Drawing the lines of congressional and state legislative districts has been controversial since the early days of the republic. In the colonial era, governments used both land units and population as measures of apportionment. County-based systems of redistricting led to great differences in the number of people represented by each legislator. The U.S. Constitution incorporated both land-based (the Senate) and population-based (the House) representation. Most states entering the union used population-based representation in redistricting, but some used a combination of both. Malapportionment – unequal representation by population – was common as states limited the impact of population shifts to urban areas, preserving rural power in state houses.

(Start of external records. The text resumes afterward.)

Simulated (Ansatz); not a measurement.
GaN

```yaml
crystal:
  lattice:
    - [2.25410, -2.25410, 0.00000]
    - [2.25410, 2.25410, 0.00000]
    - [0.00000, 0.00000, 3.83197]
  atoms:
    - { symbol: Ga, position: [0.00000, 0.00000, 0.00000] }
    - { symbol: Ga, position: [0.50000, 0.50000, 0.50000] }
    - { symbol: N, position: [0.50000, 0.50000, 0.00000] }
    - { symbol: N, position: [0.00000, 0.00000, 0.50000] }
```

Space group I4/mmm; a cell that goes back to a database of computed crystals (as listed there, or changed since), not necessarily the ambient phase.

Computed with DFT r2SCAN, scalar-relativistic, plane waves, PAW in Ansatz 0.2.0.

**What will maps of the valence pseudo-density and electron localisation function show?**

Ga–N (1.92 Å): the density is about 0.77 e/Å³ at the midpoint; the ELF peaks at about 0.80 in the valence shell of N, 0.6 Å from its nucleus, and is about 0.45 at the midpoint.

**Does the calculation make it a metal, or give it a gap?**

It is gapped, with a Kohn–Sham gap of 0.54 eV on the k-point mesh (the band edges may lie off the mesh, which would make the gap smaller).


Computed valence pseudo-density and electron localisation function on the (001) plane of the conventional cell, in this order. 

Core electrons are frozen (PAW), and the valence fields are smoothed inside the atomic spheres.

Controversial too was the practice of gerrymandering – drawing political lines to favor incumbents or particular political parties. The term refers to Elbridge Gerry, the Democratic-Republican governor of Massachusetts who in 1812 sought to draw legislative district lines in his state in such a way as to ensure his party’s dominance of the state senate. The resulting map prompted an artist to add wings, claws and a beak to a Boston-area district. The press called the creature a “Gerrymander.”
Gerrymandering is still practiced today and takes many forms. Bipartisan gerrymandering occurs when political parties agree to draw lines favoring incumbents, thus discouraging newcomers and thwarting voters’ desire for change. Packing is a form of gerrymandering that occurs when lines are drawn to corral voters of one party substantially in one or more districts, thus diluting their power to affect the vote in other districts. Cracking is a form of gerrymandering that dilutes partisan voters’ strength by scattering them among several districts. These techniques have also been used to concentrate or dilute the voting power of minority groups.
By the early 1900s, population disparities among representational districts throughout the United States had become common. Yet courts initially were reluctant to insert themselves in the political machinations of redistricting. As late as 1946, in Colegrove v. Green, the United States Supreme Court declined to give relief in an Illinois case where one district had nine times more people than did another. By 1962, however, the U.S. Supreme Court had had a change of heart. In Baker v. Carr, the court intervened in a suit brought by urban residents who contested the make-up of the rural-controlled Tennessee Legislature, which had not been redistricted since 1901. The court held that complaints against malapportionment were “justiciable” and remanded the case to a lower court. The high court, however, did not specify what level of population disparity between districts could be constitutionally allowable.
But two years later, the U.S. Supreme Court established the “one-man, one-vote” rule, which had far-reaching impact on redistricting across the country. The court, in Wesberry v. Sanders, invoked the 14th Amendment’s equal protection clause, striking down Georgia’s congressional redistricting plan. The court said that “as nearly as is practicable, one man’s vote ought in a congressional election to be worth as much as another’s.”
In a second 1964 case, Reynolds v. Sims, the court held that both houses of a bicameral state legislature must be “based substantially on population.” The two high court decisions brought a flurry of lawsuits at the state level as reformers sought to correct years of malapportionment in state legislatures. By 1966, 46 of the 50 states had brought their apportionments into conformity with the standard of population equality.
While these court decisions helped address malapportionment, they proved not to be a cure-all for the problem of gerrymandering. Majority parties used the dictum for equal representation to justify bizarrely-shaped districts that preserved their status. In later years, the court began to allow some deviation in district population to preserve political boundaries and to recognize other factors important in representation, such as the cohesion of minority populations.
Redistricting is an iterative and highly contentious process. In many states partisan tensions and lawsuits accompany each redistricting cycle. One especially controversial redistricting example is the 2003 (mid-decade) congressional redistricting in Texas orchestrated by Tom DeLay specifically to maximize the number of Republicans in the Texas Congressional delegation. To prevent a quorum in the Legislature Texas Democrats fled across state lines, but ultimately the plan passed. The Supreme Court of the United States (in League of United Latin American Citizens v. Perry) upheld the new districts as being legal under the federal and Texas Constitutions.